Well I actually was not planning on blogging today, but I sat down at my computer to check email, Facebook, and stuff when a beautiful cat jumped into my lap. She is now asleep, and I am a sap. :) I don't have the heart to kick her off, so I am blogging today. :)
The truth is, I've been feeling a bit bummed. I read a book a while ago that had a list of 20 or 30 things that people who lose weight and keep it off have done. It was scientifically proven and blah blah. Two of the things were - weigh yourself often; and don't let that number get to them. They are able to look at it as a reflection of either what they have done well, or what they still need to change in their diet.

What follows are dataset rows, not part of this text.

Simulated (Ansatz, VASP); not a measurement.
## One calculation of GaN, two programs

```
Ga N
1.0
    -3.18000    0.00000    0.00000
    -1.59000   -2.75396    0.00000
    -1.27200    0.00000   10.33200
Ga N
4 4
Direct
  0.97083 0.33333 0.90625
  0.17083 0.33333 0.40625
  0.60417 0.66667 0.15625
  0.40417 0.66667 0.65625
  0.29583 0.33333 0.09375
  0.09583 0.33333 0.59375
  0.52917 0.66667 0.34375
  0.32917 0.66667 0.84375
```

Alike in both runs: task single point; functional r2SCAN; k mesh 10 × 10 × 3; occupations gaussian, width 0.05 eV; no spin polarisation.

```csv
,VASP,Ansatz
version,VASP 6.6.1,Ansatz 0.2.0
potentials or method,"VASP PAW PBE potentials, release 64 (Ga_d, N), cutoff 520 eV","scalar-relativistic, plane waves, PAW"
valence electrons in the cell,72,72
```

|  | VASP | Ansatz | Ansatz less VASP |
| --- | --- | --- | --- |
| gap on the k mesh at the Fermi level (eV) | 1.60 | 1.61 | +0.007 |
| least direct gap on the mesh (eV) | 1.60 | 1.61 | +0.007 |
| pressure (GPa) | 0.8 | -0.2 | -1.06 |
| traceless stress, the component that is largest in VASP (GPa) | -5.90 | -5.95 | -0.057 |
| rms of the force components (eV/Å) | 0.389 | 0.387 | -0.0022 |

Well, I've come to a realization. I am not able to do the latter. I think that I have written in the past about how the scale and I are not friends. I become obsessed, then start checking my weight more and more often. (Sometimes even multiple times in a day). The number would go up, and then I would freak out and go into some sort of depression.
At the beginning of summer I asked Greg to hide the scale, and I decided that I would only weigh myself every three weeks. Last Monday was the day to weigh in. My clothes had continued to feel more loose, and my measurements had been lower than I have ever seen, so I was sure that I would see at least four pounds on the scale, and last time I weighed in, it had been six, so maybe it would be six again blah blah. I stepped on the scale and ...2. It said I had lost 2 pounds in 3 weeks. I stepped off, and then slowly stepped on again to double check - hoping that there was some sort of mistake the first time. Of course I saw the same result. I have tried to push past it, and still worked out four days last week, but I did not enjoy it. I had to drag myself through, and I'm still stuck in this funk. I also completely pigged out over the weekend. I gave in, and didn't care. It just gets to this point where I'm fed up. I'm trying really hard to get into a good mood, and get back to just focusing on the triathlon coming up.
So I think I have decided that if I cannot handle the negative results without throwing myself off for a couple of weeks, then I'm just not going to weigh myself anymore. I'm setting goals that I have control of and can do. There are three weeks left until the competition, and before I'm back to 65 hour work weeks, so I'm going to enjoy this while I can, and not worry about a silly number. The truth is that I do feel so much better, can do more than I have ever been able to, and I am seeing some good results, so why I am wasting my time obsessing about my weight?